Third Day of Paris Workshop
Breakfast is essential. Arnie usually gets the French breakfast with two croissants and a baguette with jam, AND the obligatory coffee. I go for the American breakfast with an omelette, light and fluffy as only the French can do, and a café au lait. Orange juice on both counts.
Critiques follow and the images shown are really great. Everyone is pleased.
Given all yesterday’s extensive walking we opt for a Batobus day. We can get on and off the boat as whim dictates, and it gives everyone a different vantage point. We head downhill to a market, and on the way, we see the light making the cobble stones glow. I love the circular utility covers that dot the streets.
Down the street a few blocks, colorful tile tables with wine themes sit in the sun, finished coffee cups left behind.

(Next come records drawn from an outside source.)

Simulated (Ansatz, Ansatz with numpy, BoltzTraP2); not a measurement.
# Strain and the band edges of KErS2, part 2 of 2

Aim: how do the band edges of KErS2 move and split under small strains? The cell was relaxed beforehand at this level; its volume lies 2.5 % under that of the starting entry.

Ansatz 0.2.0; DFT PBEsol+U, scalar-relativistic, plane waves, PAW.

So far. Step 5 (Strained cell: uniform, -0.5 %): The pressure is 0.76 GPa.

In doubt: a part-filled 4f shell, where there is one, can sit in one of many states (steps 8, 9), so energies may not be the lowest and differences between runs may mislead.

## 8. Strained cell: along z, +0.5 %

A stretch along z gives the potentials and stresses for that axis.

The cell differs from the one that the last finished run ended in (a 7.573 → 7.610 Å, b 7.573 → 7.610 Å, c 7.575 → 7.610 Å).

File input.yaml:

The market we are heading for, alas, is not the one that is open today. I pop into a shop for some photographs, with permission, of course, and the lady tells me that tomorrow will be the day. I thank her by buying a couple of hair clips. She has been delightful and gracious.
On the Batobus, I am struck by the Tricouleur, as the French flag is often called. I like the way the light shines through it and I want to give it an airy feeling of of flapping in the breezes.
Our first stop is the Louvre with its juxtaposition of classic architecture and modern glass pyramids. I remember when they were built and the intensive and often vitriolic debate they caused, some people loving them, others offended by the intrusion of such “ugly” structures. I love sitting by them, watching the people go by.
Having given our participants the assignment of photographing the Louvre without photographing the Louvre, Arnie and I did our own. I loved the way that the pyramid morphed into the sky, a hint of the classic building in a reflection.
We continue on to la Tour Eiffel, but no one has asked our permission to install major construction, closing the restaurant we have in mind for lunch. Ah well, what can we do, so we walk to the other side of hte place and fine a nice place, albeit without the classic view of the tower. It is not as though any of us has not seen it before. It is relaxing, and we enjoy the quiet time, getting up now and then to make a photograph, watching, always watching, for an opportunity that strikes us.
The hords of people and lines at the tower, not to mention the hawkers of cheap, tinny Eiffel Tower models, are inhibiting, and we have no wish to subject ourselves to the madding crowd, so we catch the Batobus back toward the Louvre stop.
Meandering up the streets, we stop to look into gallery windows, checking out ones we want to visit.
We are too late for a picnic supper in the gardins, so we settle for gooey cheeses on our balcony overlooking the Pantheon. The brie with truffles and camembert with calvados-soaked apples is tasty, but very messy on the wrapper papers. Definitely not photo worthy. But we are content, and we drift off to bed.